This script allows OCR'ing documents and moving them according to information in the document.
I created it to split a large PDF and move the seperated pages according to the information in the PDFs.
It looks for things like "Herr Vorname mittlerer Name Nachname" and moves them to done/Herr Vorname mittlerer Name Nachname.pdf
. Also works
with Frau Soundso Nachname
.
If a file by the name already exists, "-0" is automatically appended. If this already exists, "-1" will be appended and so on.
Files whose names cannot be determined will be moved to the manual
folder.
You need to install Tesseract Version 5.0.0-alpha (this can be done automatically with https://github.com/NormanTUD/UsefulFreeHomeServer), you also need GhostScript, ImageMagick and pdftk.

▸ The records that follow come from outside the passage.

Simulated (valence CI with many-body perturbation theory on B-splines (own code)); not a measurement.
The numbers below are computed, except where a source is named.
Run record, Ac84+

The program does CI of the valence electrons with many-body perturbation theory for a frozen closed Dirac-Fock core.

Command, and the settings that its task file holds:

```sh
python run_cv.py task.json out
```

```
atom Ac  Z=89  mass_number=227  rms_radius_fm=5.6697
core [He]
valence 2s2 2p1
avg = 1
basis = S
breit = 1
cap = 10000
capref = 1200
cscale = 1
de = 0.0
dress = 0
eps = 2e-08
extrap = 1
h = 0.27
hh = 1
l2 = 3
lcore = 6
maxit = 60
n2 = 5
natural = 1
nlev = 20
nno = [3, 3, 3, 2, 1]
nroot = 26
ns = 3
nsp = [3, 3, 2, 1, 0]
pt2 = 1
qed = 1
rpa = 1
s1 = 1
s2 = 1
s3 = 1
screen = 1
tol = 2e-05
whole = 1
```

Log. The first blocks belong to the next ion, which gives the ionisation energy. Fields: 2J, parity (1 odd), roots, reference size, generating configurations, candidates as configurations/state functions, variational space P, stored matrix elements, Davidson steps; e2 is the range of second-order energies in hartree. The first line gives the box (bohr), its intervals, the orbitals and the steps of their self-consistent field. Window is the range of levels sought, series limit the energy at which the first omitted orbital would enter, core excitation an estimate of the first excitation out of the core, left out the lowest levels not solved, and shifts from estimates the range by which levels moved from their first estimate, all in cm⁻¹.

Create a folder called todo
and put one or many PDFs in that folder. Then run
perl parse.pl --todo=/path/to/TODO --tmp=/path/to/TMP --manual=/path/to/MANUAL --done=/path/to/DONE --crop=4000x240+260+2200
If no paths are specified, it looks in the same folder where the script itself is in.
The --crop
parameter can be left empty, but this is not recommended. It crops the image of the PDF before OCR, so that
-
OCR is much faster
-
OCR recognition is much more reliable
The crop parameter gets passed directly to ImageMagick when set. It is specified this way:
${WIDTH}x${HEIGHT}+{YSTART}+{XSTART}
and should be set according to your document.
Assuming you try to get German-like names, you can use the check.pl
in whatever folder you are in. It will check for names that the script
may have gotten wrongly. Use it with perl check.pl
.
You can also use the missing.pl
to get documents that are missing.
Both of these will not yet work with --todo, --tmp and --done and assume that you did not use any special paths.